For the past year, I’ve been covering Congress’ efforts to create a sex trafficking exception to Section 230’s immunity. From the beginning, it was clear that the proponents did not understand Section 230’s powerful but counter-intuitive doctrinal mechanisms, yet their initiative to gut Section 230 had momentum. Two bills were introduced: SESTA in the Senate and FOSTA in the House. Both bills as introduced were terrible.

After a Senate Commerce Committee hearing, SESTA was amended to fix some of its roughest edges, but the amendments didn’t resolve SESTA’s structural flaw (I’ll discuss that below). As part of a House Judiciary Committee hearing, FOSTA as introduced was replaced by substitute FOSTA, which still had problems but represented a more productive approach to address sex trafficking. Amended SESTA and substitute FOSTA passed the Senate Commerce Committee and House Judiciary Committee, respectively, queuing both up for passage by their respective chambers. However, amended SESTA has been slowed by Sen. Wyden’s hold; and for reasons that aren’t clear to me, the House Judiciary Committee didn’t report substitute FOSTA until last week. Ten days ago, the House Energy & Commerce Committee waived jurisdiction over FOSTA to help get the bill on the House floor.

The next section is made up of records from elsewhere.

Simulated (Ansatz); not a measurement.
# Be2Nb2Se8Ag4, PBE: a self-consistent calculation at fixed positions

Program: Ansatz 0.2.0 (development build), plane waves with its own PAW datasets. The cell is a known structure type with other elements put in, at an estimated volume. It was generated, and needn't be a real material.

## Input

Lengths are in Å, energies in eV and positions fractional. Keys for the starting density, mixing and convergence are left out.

Ever since substitute FOSTA emerged, one of the key questions has been how Senate and House might reconcile the different policy approaches in SESTA and FOSTA if both advanced. No one I spoke to, not even the inside-Congress experts, were confident in their predictions. Last week, a backroom deal was announced that apparently answers that question, but in substantively and procedurally deficient ways. This is BAD NEWS.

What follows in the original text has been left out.